Mabel had known there would be silence.
Mabel and Jack cannot have children. They move to Alaska to start a new life, one without the pressures of polite society. However it is not easy, the farm work is hard for her husband and money is tight. They struggle to survive the dark, cold winters and start to move apart. One night, as the snow falls, Mabel is overcome by a childish urge to make a snowman, no, a snow child. She gives it mittens and a hat and Jack carves a beautiful face in the ice. The next morning, the snow child is gone, but there is a trail of small footsteps leading into the woods.
The Snow Child is a retelling of a Russian fairy tale, Snegurochka, Little Daughter of the Snow. Moved to the wild and isolated Alaskan frontier in the twenties, it beautifully describes the land, the snow and the hardships of making a living there. It does have a timeless feel to it, although mod-cons such as internet, air travel and daylight lamps have made living there much easier now, you get the sense that not a huge amount has changed.

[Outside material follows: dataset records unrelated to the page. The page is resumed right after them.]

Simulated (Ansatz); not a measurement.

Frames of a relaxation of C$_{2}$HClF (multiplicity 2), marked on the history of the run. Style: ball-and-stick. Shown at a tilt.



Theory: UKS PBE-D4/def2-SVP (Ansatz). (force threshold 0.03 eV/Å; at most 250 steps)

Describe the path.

So this was Alaska – raw, austere. A cabin of freshly peeled logs cut from the land, a patch of dirt and stumps for a yard, mountains that serrated the sky.
It still retains the feeling of a fairy tale though, perhaps this will not be to everyone’s tastes but I loved it. It is not fast paced, and it did seem to slow a little in the middle, if you tire easily of descriptions of snowy winter wonderlands and characters doing little but farming or hunting wild animals, you may struggle. The writing carried me through and I must admit to being fond of snow – we don’t get enough of the proper stuff here. The snow is so central to the book, it brings playfulness and beauty but also danger and cold.
What Mabel beheld in the snow took her breath away. The angel was so delicate, and its wings perfectly formed, like the print left on snow where a wild bird has taken flight.
The speech between the snow child and the other characters is lacking in quotation marks which added to the doubt of her existence or realness. When she is not present, the quotation marks return (thankfully, because I lose track without them). This side of the story reminded me of Raymond Briggs’ The Snowman and I kept expecting her to melt away to nothing.
After I’d read The Snow Child, I had a look round at other reviews and one reader criticised it for implying that all it takes is a child to make women happy. I’ll admit, I’m also annoyed by books that take that view but I don’t think this is one of them. It is not set in the modern day for starters and there was still the expectation for women to have a family. Mabel left behind her old life precisely to escape the peer pressure of society and the awkward conversations. Understandably she grieves the loss of potential motherhood, it is something she wanted for herself and near the end it explains the reasons for her wanting a child. They are simple and something that at the time, only a child could really fulfil. But it is not the snow child that cures her depression. At the start she waits at home all day waiting for her husband to return, her only responsibility is to cook. She feels useless and the long, dark nights of an Alaskan winter will cause depression in even the hardiest souls, let along with no distractions. She slowly comes out of her depression when she makes friends, socialises and starts doing tasks that make her useful and takes her mind off her previous life.
As I turned over the final page, I looked out my window. Our first snowfall had arrived. Magic.
The Snow Child is available in hardback and ebook editions and is published by Headline in the UK. Thanks go to Waterstones for providing me with a copy to review. This is Eowyn Ivey’s first novel and has been chosen as one of the Waterstones 11.